Today I am proud to share Red Hat Enterprise Linux Server for ARM Development Preview with our many wonderful partners. I look forward to working with all of those who want to join us in building an open and standards based ecosystem of awesomeness. Now is a great time to reach out to myself and the team to learn more about how to get involved. See you at Red Hat Summit!

On the future of the computing industry (part 1)

January 2nd, 2014

Over the course of the next few months, I will write much about where I see the industry heading in 2014, 2015, and over the course of the coming decades. This first post is about the move to verticalized solutions, but at the same time the potential for a truly Open commoditized Cloud computing platform of the future.

The world I see ahead is a future of inevitable, unpreventable verticalization, which can be steered (by a few good men and women) to retain an Open (enough) software platform. It’s not all about ARM. But let’s take ARM as an example (and only an example here). For a “few” million dollars, I can license an architecture and SoC component IP sufficient to build my own “Server-on-Chip” style design integrating all of the features that I want on-die and/or on-package. For a bit more, I can license the architecture itself and go build it myself. “It” isn’t a Computer Architecture. “It” is a Hyperscale server SoC exploiting integration advances to do everything on-chip that we used to build in giant boxes filled with air. There are plenty enough people out there you can hire to go do this. Some will succeed, other will fail, but the minds are available on the market today.

All of this integration is possible because Moore’s Law said we would reach this point by now (you think Moore’s Law is all about faster and faster because you’ve been drinking the wrong koolaid for years, it’s actually about circuit density). Meanwhile, his friend Dennard tells us that the traditional vendors have been fighting a war of MHz and building cathedrals that won’t scale as they try ever more cleaver tricks. My favorite quote on the matter comes from AMD’s Andrew Feldman, “you’re using a Space Shuttle to go to a Grocery Store!”. What we have is “good enough”. And the Innovator’s Dilemma tells us the rest. The future isn’t about architecture X vs. architecture Y. It’s about energy, integrated fabrics, Hyperscale designs combing good enough compute performance at obscene levels of density fueling the scale we need for tomorrow. Take a look around at the industry and see where some of the leading minds in Computer Architecture are landing (hint: use your eyes and ears) and you’ll see that this train of verticalization has left the station, and it won’t be returning. Those vendors you like today? There will be 20 more of them tomorrow.
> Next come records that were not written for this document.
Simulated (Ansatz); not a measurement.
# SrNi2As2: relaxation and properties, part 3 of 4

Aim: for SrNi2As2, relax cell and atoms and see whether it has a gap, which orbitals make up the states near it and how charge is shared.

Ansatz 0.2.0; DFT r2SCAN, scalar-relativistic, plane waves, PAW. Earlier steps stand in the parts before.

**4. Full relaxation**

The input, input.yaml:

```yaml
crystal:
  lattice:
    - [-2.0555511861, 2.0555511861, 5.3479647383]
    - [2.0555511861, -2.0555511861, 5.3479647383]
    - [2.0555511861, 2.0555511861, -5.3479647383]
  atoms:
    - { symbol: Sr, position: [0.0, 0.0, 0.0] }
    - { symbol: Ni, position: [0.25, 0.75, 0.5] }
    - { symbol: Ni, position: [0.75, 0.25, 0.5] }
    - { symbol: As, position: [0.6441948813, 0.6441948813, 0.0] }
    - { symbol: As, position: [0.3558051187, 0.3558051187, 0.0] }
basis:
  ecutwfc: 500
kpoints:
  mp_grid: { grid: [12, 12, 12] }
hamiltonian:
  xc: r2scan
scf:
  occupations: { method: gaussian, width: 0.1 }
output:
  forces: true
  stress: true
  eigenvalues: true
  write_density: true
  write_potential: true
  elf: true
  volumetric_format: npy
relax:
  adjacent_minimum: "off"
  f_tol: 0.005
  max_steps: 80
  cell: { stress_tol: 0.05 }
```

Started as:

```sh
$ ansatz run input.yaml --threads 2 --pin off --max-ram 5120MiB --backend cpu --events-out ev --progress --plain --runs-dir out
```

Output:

Done right, we reach a point in about ten years from now where computing becomes a simple utility. Amazon spot pricing move over. In fact, Cloud Computing as we know it today is totally nonsensical drivel. In the future, units of computation are standardized on some level to the point that they are traded on open markets as commodities, with speculators trading on futures in much the same way that they do on crops and other commodities today (I believe this so strongly that I preemptively filed patents in this area several years ago). Workloads dynamically move around the world in response to many stimuli (instantaneous pricing, weather, energy availability, economic, security and political concerns, etc.). Nobody will pay for their Operating System per-se, but they will pay for complete solutions that provide all of the plumbing necessary to build the new “Cloud” (I hate that term) of tomorrow. And the company (or individuals) who build the technology that can power the exchanges and commoditized computing of tomorrow will be the ones cashing in at the end.

The coming decade will see also the rise of heavily integrated hardware and software solutions. As I noted above, these days “anyone” can build their own custom SoC. And many will. Many of these will follow the Apple model, building walled gardens running their own hardware, own firmware, own Operating System. So “done wrong” the future becomes a scary Apple-move-over Dystopia in which we long for the “good old days” of the Unix Wars when vendors produced such “compatible” systems. Some of the really big boys have all of the incentive in the world to go build these walled gardens, and we have very little time to steer them right.

libkmod replaces module-init-tools

December 20th, 2011

UPDATE: For more information, consider joining #kmod on Freenode. Development is using the existing linux-modules@vger.kernel.org mailing list.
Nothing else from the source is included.